The effects and mechanisms of chip aging, plus how to predict a device’s lifetime.
A Q&A with Moortec CTO Oliver King.
Why is understanding your chip’s age important?
Semiconductor devices age over time, we all know that, but what is often not well understood are the mechanisms for aging or the limits that will cause a chip to fail. In addition, there is bound to be a requirement for a minimum lifetime of a device which will depend on application but could be two or three years for a consumer device and up to twenty-five years for a telecommunications device. Given that lifetime requirement and often poorly understood aging processes, many chips designed today are over-designed to ensure reliable operation. If you understand that aging process or better still can monitor the aging process then you can reduce the over design and potentially even build chips that react and adjust for the aging effect, or predict when that chip is going to fail.

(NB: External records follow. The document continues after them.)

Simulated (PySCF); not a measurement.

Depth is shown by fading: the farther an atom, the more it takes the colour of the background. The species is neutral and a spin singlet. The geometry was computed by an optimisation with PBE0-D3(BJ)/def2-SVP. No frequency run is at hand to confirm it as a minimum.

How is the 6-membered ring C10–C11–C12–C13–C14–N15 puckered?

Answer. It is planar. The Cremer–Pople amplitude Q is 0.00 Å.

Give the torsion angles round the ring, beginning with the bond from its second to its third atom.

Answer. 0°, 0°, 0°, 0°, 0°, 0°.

Chips at the moment are not getting anywhere near their total lifespan because, in most cases, there isn’t any in-chip monitoring taking place. I sometimes use the analogy of a rental car which you want to give back with an empty fuel tank. If your chip has a defined lifetime, then you want to run it as hard as you can to just perform within spec for the lifetime, or looking at it the other way, you want to hand your rental car back just as you run out of fuel.
What are the effects and mechanisms of ageing?
There are a number of mechanisms which contribute, the most notable ones are electromigration, hot carrier effects, and bias temperature instability. Whilst some of this can be mitigated through design techniques, and CAD tools exist to help with that, they can only go so far. In the case of bias temperature instability, the mechanisms are not fully known. Whilst traditionally only negative bias temperature instability (NBTI) was considered an issue, now, with the introduction of high K metal gates at 28nm positive bias temperature instability (PBTI) is now a problem as well.
The result of BTI is to raise threshold voltages, and the effect is very temperature dependent, so without a good model of device use it is hard to predict and thus design for. In addition, aging effects in general are, by nature, hard to measure because it takes a long time even with acceleration techniques such as HTOL to get a device to end of life.
How can we help predict device lifetime?
From Moortec’s perspective, we are working on monitors that can be used to measure the aging process of a device in the field, by having reference structures and comparing them to live structures, we can compare the two over time. This is one application that is being used at the moment, alongside using the information to adjust the supply to bring the chip back to the performance level that you expect, or need. This is actually quite common, particularly in devices where there is a requirement for a particular throughput.
How does this help with choosing the lifetime of your chip?
The thing is that aging is complex and very dependent on use case and environment. In most modern applications neither of those is well known and often will vary over time itself.
If we take the smartphone as an example, there will be modes where it is doing very little – where the clock frequency is low, the voltage supply is low. At the other extreme it will be playing HD video – the clock will be run at high rates and the supply will be correspondingly high. Obviously, if you took that device and left it in the low power state it would age at a significantly lower rate than if you left it in the high power state. The trouble is, at design time you don’t know what that ratio is. Of course, this example is actually already a simplified case because more often than not there will be more than two states so you have to make assumptions about time spent in each state, and build margins in to cope with the unknowns. By allowing the system to monitor that aging, then, potentially, you can optimize DVFS schemes, you can predict lifetime or, perhaps, even reign in certain modes to insure that a particular lifetime is met.
Another example is the bitcoin mining application. This is at the other end of the scale, where devices are manufactured to sit in large arrays. Each chip will vary with process and they will age differently partly as a result of process variation, and partly because their loads won’t always be equal. If you can monitor all those conditions, then you can optimize each of those chips to run at peak performance.
Nice article capturing the methodology of on-device monitoring! Simulation using device models is another faster, cost effective method out there to predict lifetime of IC components.